About

Grammar Watch disseminates open access grammars, so the most important credits go to authors, institutions and publishers openly sharing grammatical descriptions.

The first version of Grammar Watch was initiated by Frans Plank, and a distinguished roster of contributors ensured broad coverage of grammars from around the world (see History below). The bibliographical task of tracking grammatical descriptions is now ably served by Glottolog. A later version of Grammar Watch focused on grammars available online; it was collated by Martin Haspelmath and based in part on earlier Grammar Watch listings.

The current version of Grammar Watch was created by Mark Dingemanse, who also maintains the Grammar Watch group library. Sterre Leufkens, Florian Matter and Jorge Rosés Labrada are contributing curators. This site runs on free and open source software. It uses ZotPress connected to a Zotero group library to display rich bibliographies in WordPress.

Historical note

We preserve here Frans Plank’s description of the state of Grammar Watch in 2006, which eloquently captures the reason to take grammars seriously:

Although it only covers about a decade, and cannot claim completeness, the list is already longer than those which entire previous centuries could take credit for. With grammarwriting a growth industry, linguistics, long remarkably uncurious and given to hasty generalization, is, for the first time, seriously closing in on its subject matter, human language in all its manifestations. As each grammar is a token of our profession’s respect for a culture, so is the attention we pay to each grammar a measure of our self-respect as theoretical linguists.

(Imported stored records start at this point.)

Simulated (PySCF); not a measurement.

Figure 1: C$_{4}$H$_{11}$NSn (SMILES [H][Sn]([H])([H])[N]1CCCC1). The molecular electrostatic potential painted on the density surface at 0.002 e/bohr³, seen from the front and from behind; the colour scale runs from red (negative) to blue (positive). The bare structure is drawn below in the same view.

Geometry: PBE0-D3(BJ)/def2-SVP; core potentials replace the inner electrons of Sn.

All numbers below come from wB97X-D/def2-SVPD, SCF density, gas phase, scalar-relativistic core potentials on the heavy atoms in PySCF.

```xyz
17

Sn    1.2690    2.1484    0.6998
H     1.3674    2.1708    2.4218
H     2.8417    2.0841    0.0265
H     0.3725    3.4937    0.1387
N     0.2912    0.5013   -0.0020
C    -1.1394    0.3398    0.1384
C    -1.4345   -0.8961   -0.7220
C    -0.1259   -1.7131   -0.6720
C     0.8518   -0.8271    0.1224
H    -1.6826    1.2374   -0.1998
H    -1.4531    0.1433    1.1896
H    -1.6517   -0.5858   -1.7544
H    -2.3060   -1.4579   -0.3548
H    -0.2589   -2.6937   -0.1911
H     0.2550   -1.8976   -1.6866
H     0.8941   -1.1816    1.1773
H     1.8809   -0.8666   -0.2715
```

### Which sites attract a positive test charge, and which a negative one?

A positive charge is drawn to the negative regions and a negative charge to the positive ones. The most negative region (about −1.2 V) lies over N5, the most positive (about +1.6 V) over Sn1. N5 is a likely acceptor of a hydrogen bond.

The listings have been compiled by Peter Bakker (Pidgins, Creoles, Mixed; Romani; Americas), Hilary Chappell (Sino-Tibetan, Tai, Austroasiatic, Hmong-Mien), Nick Evans (Australian), Alice Harris (Caucasus), Larry Hyman (Sub-Saharan Africa), Aleksandr E. Kibrik (The Caucasus), Marianne Mithun (The Americas), Edith Moravcsik (Finno-Ugric, Baltic, Slavic – with help from Istvan Kenesei, Maria Koptjevskaja-Tamm, and Bernard Wälchli), Malcolm Ross (Pacific), Wolfgang Schellinger (The Rest), Anna Siewierska (North Africa, Near and Middle East – with Jouni F. Maho contributing much on African and Afroasiatic), and Frans Plank (here, there, and everywhere), with occasional help from Dan Slobin. Thomas Mayer and Tatsiana Mayorava

(Frans Plank in ALT News, April 2005/March 2006)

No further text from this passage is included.